Kafka Video Streaming with Flask

1 Overview

Distributed architecture has been all the rage this past year. As programmers get frustrated with the troubled monoliths that are their legacy projects, Micro Services and Service Oriented Architecture (SOA) seem to promise a cure for all of their woes.

True or not, SOA does come with some serious challenges, the first of which is how do organize communication between totally decoupled systems? How does your accounting service know about a customer purchase? What about the shipping, or inventory services? Real-time updates, canceled orders, and time-sensitive communication become a lot more difficult as you introduce more pieces to the puzzle.

Developed by a social-media blue chip, Kafka has become one of the key technologies to answering this question of how to broadcast real-time messages and event logs to a massively scaled and distributed system. In this project, we’ll be taking a look at Kafka, comparing it to some other message brokers out there, and getting our hands dirty with a little video streaming project. And if you’re thinking, “But wait! Kafka was built for message streaming, not video,” you’re right on the money. Kafka’s not gonna be your best bet for video streaming, but web cam feeds are a lot more fun to publish than a ho-hum CSV file.

Kafka

So what’s the deal with Kafka anyway?

Kafka is Apache’s platform for distributed message streaming. It was originally developed by the LinkedIn team to handle their shift to SOA. Kafka is notoriously resilient to node failures, and supports automatic recovery out of the box. It is intended to serve as the mail room of any project, a central spot to publish and subscribe to events.

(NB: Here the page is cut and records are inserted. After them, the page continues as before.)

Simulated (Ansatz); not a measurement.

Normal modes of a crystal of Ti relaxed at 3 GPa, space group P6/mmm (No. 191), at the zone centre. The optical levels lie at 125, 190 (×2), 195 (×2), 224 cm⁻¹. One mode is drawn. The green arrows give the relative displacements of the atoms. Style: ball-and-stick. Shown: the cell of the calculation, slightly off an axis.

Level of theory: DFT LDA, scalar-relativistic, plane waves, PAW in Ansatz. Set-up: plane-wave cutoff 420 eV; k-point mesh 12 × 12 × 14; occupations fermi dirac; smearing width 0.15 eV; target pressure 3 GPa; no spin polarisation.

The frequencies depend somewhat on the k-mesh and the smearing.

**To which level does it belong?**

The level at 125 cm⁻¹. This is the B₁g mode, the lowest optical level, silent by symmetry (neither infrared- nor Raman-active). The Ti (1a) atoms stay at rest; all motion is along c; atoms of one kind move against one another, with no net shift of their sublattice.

The Kafka pipeline excels in delivering high-volume payloads; ideal for messaging, website activity tracking, system-health metrics monitoring, log aggregation, event sourcing (for state changes), and stream processing. Its built-in persistence layer provides Consumers with a full log history, taking the pressure off in failure-prone environments.

 
Kafka vs other Message Brokers

eing, at its core, a distributed messaging system, Kafka reminded me immediately of the RabbitMQ Message Broker (Kafka even noticed the similarities). They both use topic-based pub-sub, and they both boast truly asynchronous event messaging. So, what’s the real difference anyway?

 

 

As previously mentioned, Kafka is all about the large payload game. It’s built to expect stream interruptions and provides durable message log at its core. If a Consumer goes down in the middle of reading the stream, it just spins back up, and picks up where it left off. The exact opposite is true for RabbitMQ’s fire-and-forget system, where the broker is (by default) not responsible for log retention. Built as an all-purpose broker, Rabbit does come with some basic ACK protocols to let the Queue know when a message has been received. However, once out of its hands, Rabbit doesn’t accept any responsibility for persistence; fault tolerance is on the Consumer.

RabbitMQ focuses instead on taking care of the complexities of routing and resource access. Clients only have to subscribe to a particular topic or message queue and that’s it; messages start flowing without much thought to what came before or who else is consuming the feed. On the other hand, Kafka Consumers are given access to the entire stream and must decide for themselves which partitions (or sections of the stream) they want to access. Because only one Consumer can access a given partition at a time, managing resource availability becomes an important part of any Kafka solution.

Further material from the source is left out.